3. Under registered sale deed dated 29-10-1987, the appellant put-chased the above said land and consequently came in possession of the same. It is not in dispute that the land in question was sold by the grantee to the appellant without seeking previous permission of the Government as required under Section 4(2) of the Karnataka Scheduled Castes and Scheduled Tribes (Prohibition of Transfer of Certain Lands} Act, 1978 (in short, the 'Act') which had already come into force with effect from 5-1-1979.

4. When the above facts came to the notice of the Tahsildar, he reported the matter to the Assistant Commissioner under his letter dated 28-3-1987 for resumption of the land under the provisions of the Act. The Assistant Commissioner after giving notice to the appellant and hearing him passed the order dated 28-3-1988 (Annexure-A) declaring transfer of the land in question as null and void and directed for resumption in favour of the original grantee. The appeal preferred by the appellant before the Deputy Commissioner was dismissed by order dated 7-7-1999 (Annexure-B). The writ petition filed against the orders of the Assistant Commissioner and Deputy Commissioner has also failed.

5. Sri B.M, Siddappa, learned Counsel for the appellant, has assailed the impugned order passed by the Assistant Commissioner and the Deputy Commissioner by contending firstly that since the appellant had purchased the land after expiry of the period of non-alienation, therefore the purchase was from an absolute owner, therefore Section 4 of the Act cannot have any play. Secondly, that even if the transfer can be held to be void, since he has remained in possession of the land for more than 12 years from the date of transfer, he has perfected his title by adverse possession and therefore the authorities had acted illegally in passing the order of resumption. Mr. Siddappa's last submission is that since action has been initiated after unreasonably long period, therefore as well, the impugned orders cannot be sustained. In support of his submission, he has placed reliance on the judgment of this Court, in the case of Venkatagiriyappa v State of Karnataka .

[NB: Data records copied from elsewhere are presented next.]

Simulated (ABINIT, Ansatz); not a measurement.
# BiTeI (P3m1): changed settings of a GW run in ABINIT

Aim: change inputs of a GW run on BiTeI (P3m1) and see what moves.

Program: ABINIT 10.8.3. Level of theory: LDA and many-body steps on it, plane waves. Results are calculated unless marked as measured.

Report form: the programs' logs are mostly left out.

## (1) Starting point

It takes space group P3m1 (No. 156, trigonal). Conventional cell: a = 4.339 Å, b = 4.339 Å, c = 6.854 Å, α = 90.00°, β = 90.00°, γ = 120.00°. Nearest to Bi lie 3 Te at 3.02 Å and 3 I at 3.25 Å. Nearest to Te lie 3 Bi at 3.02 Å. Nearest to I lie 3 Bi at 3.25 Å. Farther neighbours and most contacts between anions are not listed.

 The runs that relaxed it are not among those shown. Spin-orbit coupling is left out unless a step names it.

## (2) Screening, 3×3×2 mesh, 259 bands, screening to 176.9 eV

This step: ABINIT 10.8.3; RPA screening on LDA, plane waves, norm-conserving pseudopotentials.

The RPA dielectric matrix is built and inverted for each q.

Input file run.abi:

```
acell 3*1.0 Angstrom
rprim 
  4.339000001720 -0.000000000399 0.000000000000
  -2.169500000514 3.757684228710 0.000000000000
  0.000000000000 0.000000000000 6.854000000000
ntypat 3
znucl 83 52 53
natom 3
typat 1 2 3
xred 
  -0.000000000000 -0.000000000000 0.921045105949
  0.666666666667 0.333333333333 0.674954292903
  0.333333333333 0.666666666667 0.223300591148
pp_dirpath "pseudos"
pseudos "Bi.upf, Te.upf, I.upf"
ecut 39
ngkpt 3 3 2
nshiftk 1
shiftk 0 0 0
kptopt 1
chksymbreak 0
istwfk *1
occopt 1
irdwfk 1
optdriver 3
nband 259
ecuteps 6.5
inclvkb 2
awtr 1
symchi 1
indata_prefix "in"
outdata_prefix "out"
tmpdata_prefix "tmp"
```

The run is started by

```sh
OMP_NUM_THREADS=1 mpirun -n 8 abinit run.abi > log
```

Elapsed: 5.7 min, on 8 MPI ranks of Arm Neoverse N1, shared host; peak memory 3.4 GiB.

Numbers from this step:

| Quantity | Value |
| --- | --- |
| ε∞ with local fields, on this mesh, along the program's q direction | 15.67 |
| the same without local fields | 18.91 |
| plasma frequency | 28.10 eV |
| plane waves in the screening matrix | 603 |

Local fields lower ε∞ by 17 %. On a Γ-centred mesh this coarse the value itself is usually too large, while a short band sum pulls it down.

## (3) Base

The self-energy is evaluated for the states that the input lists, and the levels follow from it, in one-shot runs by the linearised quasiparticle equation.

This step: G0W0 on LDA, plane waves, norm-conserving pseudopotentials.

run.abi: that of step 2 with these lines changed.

6. The constitutional validity of the Act was upheld by the Supreme Court in the case of Manchegowda v. State of Karanakaka. In para 11 of the report, it has been held that.-

"It is quite clear that the condition regarding prohibition of transfer of granted land had been introduced in the interest of the grantees for the purposes of upkeep of the grants and for preventing the economically dominant sections of the community from depriving the grantees who belong to the weaker sections of the people of their enjoyment and possession of these lands and for safeguarding their interests against any exploitation by the richer sections in regard to the enjoyment and possession of these lands granted essentially for their benefit. As the statement of objects and reasons indicates, this prohibition on transfer of granted land has not proved to be a sufficiently strong safeguard in the matter of preserving grants in the hands of the grantees belonging to the Scheduled Castes and Scheduled Tribes; and, in violation of the prohibition on transfer of the granted land, transfers of such lands on a large scale to the serious detriment of the interests of these poorer sections of the people belonging to the Scheduled Castes and Scheduled Tribes had taken place. In view of this unfortunate experience the legislature in its wisdom and in pursuance of its declared policy of safeguarding, protecting and improving the conditions of these weaker sections of the community, thought it fit to bring about this change in the legal position by providing that any such transfer except in terms of the provisions of the Act will be null and void and not merely voidable".

7. Now for weighing the correctness of the contentions made on behalf of the appellant we need to refer to the statutory provisions contained in the Act.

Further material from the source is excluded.